Jessica Hacker: Couponer Extraordinaire
Since January, Jessica Hacker, a mother of three teenage boys and a 2-year- old girl in Caldwell, Idaho, has managed to avoid spending any money at her local Albertsons, yet has come away with all of the groceries she needed.
May 9, 2011
MICHAEL GARRY
Since January, Jessica Hacker, a mother of three teenage boys and a 2-year- old girl in Caldwell, Idaho, has managed to avoid spending any money at her local Albertsons, yet has come away with all of the groceries she needed.
How did she do this? No, she is not part of an organized retail shoplifting crew. She did it by shrewdly cashing in a variety of manufacturer coupons coupled with store specials.
In fact, in April she ended up with a net gain of 27 cents on all of her grocery purchases. “There’s nothing better than not paying for groceries,” she told SN during a phone interview from Albertsons, where she was giving a couponing lesson to another shopper. Thanks to coupons, she was able to quit her job as an escrow officer eight months ago. She spends three hours per week gathering up coupons from print and online sources.
Hacker is one of the new breed of coupon-clippers featured on the new TLC reality show “Extreme Couponing” who manage to save thousands of dollars on grocery purchases. In fact, Hacker appeared in the April 6 premiere of the show, which airs Wednesdays at 9:30 p.m. ET. She also recently started running her own couponing website, Living on a Coupon.
“Couponing is a lifestyle change,” she said. “It changes the way you shop. I could never imagine just going to a store and buying something if I didn’t have a coupon for it.”
Well, that’s not completely true — she does still buy products like milk and produce at full price since there just aren’t many coupons available for them. But lately even those products have been covered by money back from deals and coupons on other products.
Hacker budgets $160 on groceries per month for a family of six, down from the $800 to $1,000 she used to spend before she got into serous couponing. Hacker does have one advantage not available to most shoppers — she lives on 23 acres of land and raises geese, pigs and chickens that help feed her family.
On coupon items, she aims at saving at least 70% on an item “for it to be worth my time.” On average she saves between 80% and 96%. And sometimes she gets money back. Her average monthly savings is between $2,000 and $3,000.
Of course, most manufacturer coupons don’t offer such steep discounts, so to get them Hacker, like her extreme couponing cohorts, “stacks” the coupons with store sales on the same item that typically come around every three to four months. “I look for a good killer sale at the store,” she said. Ironically, most of her manufacturer coupons expire before such sales materialize.
Another extreme couponing tactic includes obtaining multiple copies of the Sunday newspaper. Hacker pays $3 per week for five copies, an “extreme couponing deal” she inspired at her local newspaper.

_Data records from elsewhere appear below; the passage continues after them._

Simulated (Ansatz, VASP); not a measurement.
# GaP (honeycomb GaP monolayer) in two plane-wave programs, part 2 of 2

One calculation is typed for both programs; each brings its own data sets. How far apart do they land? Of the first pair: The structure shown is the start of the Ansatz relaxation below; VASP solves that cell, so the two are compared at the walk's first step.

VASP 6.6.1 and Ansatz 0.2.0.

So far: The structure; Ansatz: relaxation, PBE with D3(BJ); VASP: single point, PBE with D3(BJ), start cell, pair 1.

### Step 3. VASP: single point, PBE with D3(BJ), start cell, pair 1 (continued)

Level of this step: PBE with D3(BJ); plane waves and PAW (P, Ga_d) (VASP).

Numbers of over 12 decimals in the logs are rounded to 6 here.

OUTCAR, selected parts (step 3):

But the coup de grace — where the real savings takes place — is the quantity of discounted items she buys. Last year, she got six cases of barbecue sauce, enough to last for a year, and paid nothing after all her deals were processed. “I’ve still got a case left, and there’s still two to three months before the next seasonal promotion,” she noted. Other stock-up items include diapers, toilet paper, soup, beans, seasonings, granola bars, cereal, soap, band-aids and razors.
The barbecue sauce doesn’t expire until next year, but if she finds herself with an excess of product as its expiration date nears, she gives it away to family and friends or donates it to a food pantry.
Hacker is sensitive to other shoppers in the store. Rather than clear the shelves of the barbecue sauce, she placed an order for six cases with the store manager, who “didn’t have a problem doing that at all,” she said. She uses a self-checkout lane for purchasing other large quantities of discounted items.
Remarkably, Hacker, who did not grow up exposed to the coupon habit, never used coupons before taking it up two years ago. She caught the bug after buying a new washing machine and being given a coupon booklet for free Tide. Like many shoppers she has found her frugality particularly helpful during the recession.
“The power of coupons is amazing, it really is,” she said.